That’s why I called it the magic of 20–20 hindsight and hot takes.
I predicted the Vikings and Rams are the two best teams in the NFC, and the way Cousins pulled out a game they should have lost 99% of the time (that roughing call against Matthews on the interception was a joke) says a lot about his ability, and even more about the weakness in the Packers defense.
What I didn’t see coming was how badly Philadelphia is playing. How can we explain Super Bowl experienced safeties taking bad angles on simple inside routes and giving up 75-yard touchdowns?
But week 2’s hot take has to be the two recycled QBs, Fitzpatrick and Keenum. Their careers have been marked with great games followed by horrific games that kill their teams and cause management to lose faith in them.
Keenum played out of his mind the entire year for the Vikings, leading them to wins in a few very close games, plus the miracle in the playoffs against the Saints, but management still got someone else.
With a game against a mediocre team in Baltimore, and a home game where they’ve been very competitive against the Chiefs the last couple of years. There’s a chance for the Denver Broncos to be leading the AFC West after four weeks! How’s that for overreacting?
Then, we’ve got to look at Tampa Bay. Fitzpatrick has been with lousy teams, so his good play was usually masked by the incompetence of everyone else around him, but he, too, has been shuffled around the league like one of those decks your grandparents have used for so long, you know the value of the cards because of the scratches and wear marks.

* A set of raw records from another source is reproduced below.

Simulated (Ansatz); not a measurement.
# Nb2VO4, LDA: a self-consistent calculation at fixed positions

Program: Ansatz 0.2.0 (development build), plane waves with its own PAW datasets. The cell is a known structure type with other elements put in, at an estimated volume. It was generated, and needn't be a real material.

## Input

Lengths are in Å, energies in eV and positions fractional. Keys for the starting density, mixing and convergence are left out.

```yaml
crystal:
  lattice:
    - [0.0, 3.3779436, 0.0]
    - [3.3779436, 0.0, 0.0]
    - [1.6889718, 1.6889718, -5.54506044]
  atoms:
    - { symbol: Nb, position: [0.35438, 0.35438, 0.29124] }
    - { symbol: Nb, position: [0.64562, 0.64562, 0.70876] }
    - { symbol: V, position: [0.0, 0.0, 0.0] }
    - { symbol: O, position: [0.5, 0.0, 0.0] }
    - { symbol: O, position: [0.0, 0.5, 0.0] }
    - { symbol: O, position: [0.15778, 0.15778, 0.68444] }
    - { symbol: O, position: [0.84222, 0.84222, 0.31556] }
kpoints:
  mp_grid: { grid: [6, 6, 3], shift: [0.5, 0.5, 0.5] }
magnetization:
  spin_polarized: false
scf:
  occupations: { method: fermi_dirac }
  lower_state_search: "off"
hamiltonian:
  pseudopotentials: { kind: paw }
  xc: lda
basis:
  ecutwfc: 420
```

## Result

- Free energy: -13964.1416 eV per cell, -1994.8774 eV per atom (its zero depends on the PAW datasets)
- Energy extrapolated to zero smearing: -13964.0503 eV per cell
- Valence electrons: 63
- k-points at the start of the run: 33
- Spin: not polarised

And yet, in spite of Patrick Mahomes lighting up the NFL world on fire, guess who has the best QBR among starting quarterbacks? This is absolutely insane.
Now, Fitzmagic gets to play a home game against a Steelers defense that gave up 42 points to the Chiefs, while Ben Rothlisberger had six turnovers against the Browns and two interceptions reversed by penalties against the Chiefs. The following week is at Chicago, who can’t possibly score defensive touchdowns in every game they play. Throw in Cleveland in week six, and the Bucs could be sitting at 6 wins in October.
Who knew Jameis Winston was such a key for Tampa Bay to be terrible this year?
Finally, I didn’t say anything last week, because of a ridiculous fumble by the tight end on a game winning drive in the 4th quarter, but…
ANDREW LUCK is back!
They have a very difficult three games coming up, so even I can’t overreact enough to suggest that he can somehow return the Colts to the top of the baked brie that is the AFC South — once you crack the hard shell of the Jacksonville defense, everything else is just soft, sweet and gooey calories to fatten up your record. (Blake Bortles will have to play like he did Sunday in a Super Bowl before change my mind about him, and Tennessee and Houston are just awful teams disguised by the presence of a couple of star players.)
As you wrote earlier, they have a soft schedule and a decent chance to sneak into the playoffs. Their offensive coordinator has got to be a genius given the number of times T.Y. Hilton still gets open, considering the lack of talent among their other skills players.
Finally, next week is the battle of Los Angeles. The Chargers will have more fans at that game than they do for the remainder of their combined home games. Without Joey Bosa’s pass rush, I’m hoping the Goff finally completes a long pass to a receiver in stride. In two games, he’s missed on three long passes that could have easily been touchdowns. If he finally hits those passes, the Rams could score 40 points.